Crock-pot Chicken Livers for Two
8 ounces Chicken Livers
1/4 cup + 2 tablespoons GF Flour, divided
1/8 teaspoon pepper
2 slices bacon, diced
2 green onions with tops, chopped
1 cup chicken stock
2 tablespoons raw milk
2 oz Dried Shiitake Mushrooms
2 Tablespoons white wine
  • Mix 1/4 cup flour and pepper in a small bowl.  Cut chicken liver into bite-size pieces, add to flour in bowl and toss to coat well. 
  • Fry bacon pieces in large skillet; remove when brown into crock-pot.  Add flour-coated chicken livers and green onion to bacon fat in skillet; saute until lightly browned but not cooked through.  Remove livers and onion into crock-pot.
  • Pour chicken stock into skillet and stir into dripping.  Whisk in 2 tablespoons flour.  Stir until thickened.  Add wine and pour into crock-pot 
  • Cover and cook on high for 45 minutes and then on low for 2-3 hours.
  • Serve over mashed potatoes, noodles or rice.

Crock-pot Creamed Corn for Two
8 ounces frozen sweet corn
2 ounces creamed cheese
2 tablespoons Butter
1 teaspoon honey
2 teaspoons raw milk
Salt and Pepper to taste
  • Place corn in small crock-pot. 
  • Dice Creamed Cheese and butter.  Add to crock-pot along with remaining ingredients. 

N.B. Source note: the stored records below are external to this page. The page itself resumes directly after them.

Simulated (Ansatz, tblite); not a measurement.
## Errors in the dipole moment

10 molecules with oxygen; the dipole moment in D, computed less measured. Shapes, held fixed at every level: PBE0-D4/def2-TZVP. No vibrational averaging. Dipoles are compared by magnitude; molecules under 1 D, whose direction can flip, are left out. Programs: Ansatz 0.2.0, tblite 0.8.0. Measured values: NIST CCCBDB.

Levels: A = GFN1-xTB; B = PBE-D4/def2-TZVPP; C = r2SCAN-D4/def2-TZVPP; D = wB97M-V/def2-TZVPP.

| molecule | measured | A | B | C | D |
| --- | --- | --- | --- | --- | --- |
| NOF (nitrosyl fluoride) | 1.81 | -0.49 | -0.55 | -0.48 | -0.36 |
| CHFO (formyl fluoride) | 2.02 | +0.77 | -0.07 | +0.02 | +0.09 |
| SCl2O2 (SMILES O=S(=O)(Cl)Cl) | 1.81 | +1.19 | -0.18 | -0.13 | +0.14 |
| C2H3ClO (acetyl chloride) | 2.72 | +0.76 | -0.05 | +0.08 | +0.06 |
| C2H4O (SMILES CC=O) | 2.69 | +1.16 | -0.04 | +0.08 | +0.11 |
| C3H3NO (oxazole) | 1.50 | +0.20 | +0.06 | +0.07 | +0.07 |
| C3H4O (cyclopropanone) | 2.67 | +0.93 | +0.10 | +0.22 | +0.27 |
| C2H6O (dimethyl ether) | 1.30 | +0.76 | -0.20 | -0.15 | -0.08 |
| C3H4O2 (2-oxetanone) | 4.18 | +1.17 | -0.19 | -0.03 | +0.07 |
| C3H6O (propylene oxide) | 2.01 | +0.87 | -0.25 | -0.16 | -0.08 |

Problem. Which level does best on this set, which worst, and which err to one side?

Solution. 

  • Cook on high for 45 minutes.  Reduce to low and cook another 2-3 hours.

NOTE:  This made enough for three servings for us, so one serving was placed in a glass bowl with lid and put in the freezer.  My husband takes these little meals to work with him.
    TONIGHTS MEAL:  Chicken Livers with gravy served over mashed potatoes, Creamed Corn Casserole,  Sliced Tomatos (in season),  Cucumber Salad, large glass of raw milk.